How to set random seed when it is in distributed training?

sunshk1227 · May 30, 2020, 2:49am

Hi everyone!

Now I am training a model using torch.distributed, but I am not sure how to set the random seeds. For example, this is my current code:

def main():
    np.random.seed(args.seed)
    torch.manual_seed(args.seed)
    torch.cuda.manual_seed(args.seed)

    cudnn.enabled = True
    cudnn.benchmark = True
    cudnn.deterministic = True 

    mp.spawn(main_worker, nprocs=args.ngpus, args=(args,))

And should I move the

    np.random.seed(args.seed)
    torch.manual_seed(args.seed)
    torch.cuda.manual_seed(args.seed)

    cudnn.enabled = True
    cudnn.benchmark = True
    cudnn.deterministic = True

into the function main_worker() to make sure every process has the correct seed and cudnn settings? By the way, I have tried this and this behavior will make the training process 2 times slower, which really confused me.
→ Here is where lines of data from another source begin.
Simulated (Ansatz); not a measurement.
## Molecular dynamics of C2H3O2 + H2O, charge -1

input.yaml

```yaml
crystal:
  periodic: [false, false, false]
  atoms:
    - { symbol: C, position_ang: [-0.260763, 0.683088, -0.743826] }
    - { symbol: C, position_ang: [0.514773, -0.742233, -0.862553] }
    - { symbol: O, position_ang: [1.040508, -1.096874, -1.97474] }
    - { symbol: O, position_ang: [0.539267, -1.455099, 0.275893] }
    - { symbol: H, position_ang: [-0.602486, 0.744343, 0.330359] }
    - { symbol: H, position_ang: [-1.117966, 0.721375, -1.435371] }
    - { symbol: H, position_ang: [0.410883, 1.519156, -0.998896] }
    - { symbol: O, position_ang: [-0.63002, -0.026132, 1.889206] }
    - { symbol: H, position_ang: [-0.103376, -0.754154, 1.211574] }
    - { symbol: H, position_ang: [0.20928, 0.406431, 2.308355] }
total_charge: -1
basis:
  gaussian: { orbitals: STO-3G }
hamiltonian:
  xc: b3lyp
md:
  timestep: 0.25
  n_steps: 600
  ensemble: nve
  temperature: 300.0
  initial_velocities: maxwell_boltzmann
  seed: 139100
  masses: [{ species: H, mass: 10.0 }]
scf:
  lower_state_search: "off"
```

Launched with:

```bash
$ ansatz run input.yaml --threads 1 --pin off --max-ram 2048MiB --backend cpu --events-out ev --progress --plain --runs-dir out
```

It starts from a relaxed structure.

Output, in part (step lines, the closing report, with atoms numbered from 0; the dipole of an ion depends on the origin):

Thank you very much for any help!

ptrblck · May 31, 2020, 7:22am

Each process should execute the seeding code.
The slowdown might come from e.g. cudnn.deterministic = True, as this will use the default algorithm, which might be slower than the others.
Also, cudnn.benchmark = True won’t have any effect, if you set cudnn.deterministic = True.

sunshk1227 · May 31, 2020, 7:44am

Thank you very much! I get it!